Welcome to MATH 745 - TOPICS IN NUMERICAL ANALYSIS

Fall 2005
Time & Place: Mondays 13:00-14:00 in HH/207 and Thursdays 12:30-14:00 in HH/410




Instructor: Dr. Bartosz Protas
Office: HH 326, Ext. 24116
Office hours: Tuesdays 13:00-14:00 and Thursdays 11:30-12:30



Outline of the Course:

The course will focus on techniques for numerical solution of Partial Differential Equations (PDEs). The objectives of the course are essentially twofold: first, provide students with an understanding of the deeper mathematical foundations for certain classical numerical methods which they should already be familiar with, and, secondly, introduce students to more advanced numerical methods for PDEs. The course will address both theoretical aspects, such as error and stability analysis, as well as certain implementation issues. The presented methods will be illustrated using well-known PDEs from mathematical physics. The specific topics that will be discussed include (optimistic variant):

1) Critical Review of Finite--Difference Methods
     a) Discretization of differential operators; incorporation of boundary conditions
     b) Accuracy and conditioning of numerical differentiation
     c) Advanced numerical differentiation (complex step derivative, Pade schemes, compact finite differences)
2) Review of Approximation Theory
     a) Functional analysis background (Hilbert spaces, inner products, orthogonality and orthogonal systems)
     b) Best approximations
     c) Interpolation theory
3) Spectral methods for PDEs
     a) Differentiation in spectral space
     b) Fourier and Chebyshev methods; fast transforms (FFT)
     c) Application to nonlinear problems (pseudo--spectral methods, dealiasing)
4) Multiresolution methods for PDEs
     a) Orthogonal wavelets
     b) Discrete wavelet transform (DWT)
     c) Multiresolution representation of functions

Primary Reference:

     a) L. N. Trefethen, ``Spectral Methods in Matlab'', SIAM, (2000).

Supplemental References:

     b) K. Atkinson and W. Han, Theoretical Numerical Analysis: A Functional Analysis Framework, Springer (TAM 39), (2001)
     c) J. P. Boyd, Chebyshev and Fourier Spectral Methods, Second Edition (Revised), Dover, (2001).
     d) A. Cohen, Numerical Analysis of Wavelet Methods, North-Holland, (2003).

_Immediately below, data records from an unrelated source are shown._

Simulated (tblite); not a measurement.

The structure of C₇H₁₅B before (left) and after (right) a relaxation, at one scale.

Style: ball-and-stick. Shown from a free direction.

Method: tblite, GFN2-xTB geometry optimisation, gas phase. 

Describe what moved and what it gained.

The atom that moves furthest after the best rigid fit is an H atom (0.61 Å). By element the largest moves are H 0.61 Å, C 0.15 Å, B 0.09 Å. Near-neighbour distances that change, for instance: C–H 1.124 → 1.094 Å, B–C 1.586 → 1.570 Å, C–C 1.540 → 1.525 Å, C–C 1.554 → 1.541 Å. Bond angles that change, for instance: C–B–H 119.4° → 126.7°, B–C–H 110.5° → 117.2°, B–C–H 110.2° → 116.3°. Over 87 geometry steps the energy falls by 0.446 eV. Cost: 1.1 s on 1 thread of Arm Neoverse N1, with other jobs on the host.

In addition to the above references, sets of lecture notes and example MATLAB codes will be made available to students on the course webpage.

Prerequisites:

Numerical Analysis at the undergraduate level (including numerical methods for ODEs and PDEs), Partial Differential Equations, basic programming skills in MATLAB

Grades:

The final grades will be based on
     a) two 20 min quizzes (2 x 10% = 20%),
     a) two homework assignments (2 x 10% = 20%),
     b) a take-home final project (60%).

The official quiz and homework due dates:
     i) Quiz #1 - Oct. 24
     ii) Quiz #2 - Nov. 28
     iii) Homework Assignment #1 - Oct. 3 (distributed) / Oct. 10 (due)
     iv) Homework Assignment #2 - Oct. 31 (distributed) / Nov. 7 (due)
I reserve the right to alter your final grade, in which case, however, the grade may only be increased.